Most sales reps treat multi-threading as a nice-to-have. Something you do when you have time, or when the champion goes quiet. The data says you should be treating it as the job.
We analysed thousands of deals closed through trumpet Pods, and the finding is hard to ignore: the more unique stakeholders engaged in your deal, the more likely you are to win it. Not marginally more likely. Significantly more likely.
Here’s what the numbers actually look like.

Getting from one or two contacts to four doubles your chance of closing. That’s not a small improvement. That’s a complete shift in your odds.
At ten or more stakeholders, you’re closing three in every four deals. At one or two, you’re losing most of them.
Why This Happens
When only one or two people are aware of your solution, you’re entirely dependent on your champion to sell internally on your behalf.
They have their own priorities. Their own political capital to manage. Their own blind spots about what matters to different parts of the business.
The more stakeholders you bring into the conversation directly, on your terms, with your materials and your framing, the less you rely on a game of telephone.
→ You control the narrative.
→ You address objections earlier.
→ You build consensus instead of hoping it happens.
More stakeholders also means more internal advocates, even passive ones. People who have seen the Pod, read the proposal, or watched the demo. When the buying decision happens in a room you’re not in, you want as many people in that room as possible to recognise your name and your solution.
What This Means in Practice
For AEs: Multi-threading isn’t just a prospecting tactic. It’s a closing tactic.
If you’re heading into late-stage deals with fewer than four stakeholders engaged, your odds are already working against you.
Ask your champion directly:
"Who else needs to feel confident about this before we move forward?"
Then make it easy for them. Share a Pod they can forward internally. Give them something that carries your narrative for you.
For Sales Leaders: If your team is consistently working deals with one or two stakeholders, you don’t have a pipeline problem. You have a win rate problem.
Make stakeholder coverage visible.
- Track it in deal reviews
- Add it as a field in your CRM
- Coach towards it consistently
What gets measured here will directly impact revenue.
One Important Caveat: Don’t Overwhelm
More stakeholders, yes. More complexity, no not necessarily. The data shows that Mutual Action Plans with over 30 steps see win rates drop to the same level as having no Mutual Action Plan (MAP) at all. Therefore bringing more people into the deal only works if the experience is clear.
If your Pod is messy, bloated, or hard to follow, adding more viewers just amplifies the problem.
The practical takeaway:
Bring in more stakeholders, but keep the experience sharp.

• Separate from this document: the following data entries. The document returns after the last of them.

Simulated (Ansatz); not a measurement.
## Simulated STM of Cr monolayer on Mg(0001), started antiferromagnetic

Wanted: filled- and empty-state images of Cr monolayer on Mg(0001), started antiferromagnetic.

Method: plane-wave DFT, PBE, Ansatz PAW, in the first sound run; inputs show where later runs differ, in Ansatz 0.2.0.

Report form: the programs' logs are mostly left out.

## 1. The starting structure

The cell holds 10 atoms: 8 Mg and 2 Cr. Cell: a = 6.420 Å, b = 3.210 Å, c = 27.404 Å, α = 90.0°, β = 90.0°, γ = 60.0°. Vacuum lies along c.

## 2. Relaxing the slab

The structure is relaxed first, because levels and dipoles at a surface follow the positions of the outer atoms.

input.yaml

→ A clear, structured Pod works.
→ A cluttered one with 35 steps does not.
Final thoughts
Winning 75% of your deals is possible, and the data shows it happens when ten or more unique stakeholders are genuinely engaged. This isn’t down to luck, but to how the deal is worked. By starting with four stakeholders, you can double your chances of closing, and from there, continue to build broader engagement across the buying group to strengthen your position.
FAQs
Why does having more stakeholders increase win rates?
Because you are no longer relying on one person to sell internally. More stakeholders means broader buy-in, fewer hidden objections, and stronger internal support when decisions are made.
How many stakeholders should be involved in a deal?
At least four. Deals with four stakeholders double their close rate compared to those with one or two. The highest-performing deals involve ten or more stakeholders.
What is multi-threading in sales?
Multi-threading is engaging multiple stakeholders within an account, rather than relying on a single champion. This includes decision-makers, influencers, and anyone involved in the buying process.
Can too many stakeholders slow down a deal?
More stakeholders can add complexity, but only if the experience is unclear. The data shows that clear, structured Pods maintain strong win rates even with large buying groups.
What is the risk of having only one or two stakeholders?
Deals with one or two stakeholders have the lowest win rates. You are dependent on a single internal contact, which increases the risk of miscommunication, stalled deals, or internal misalignment.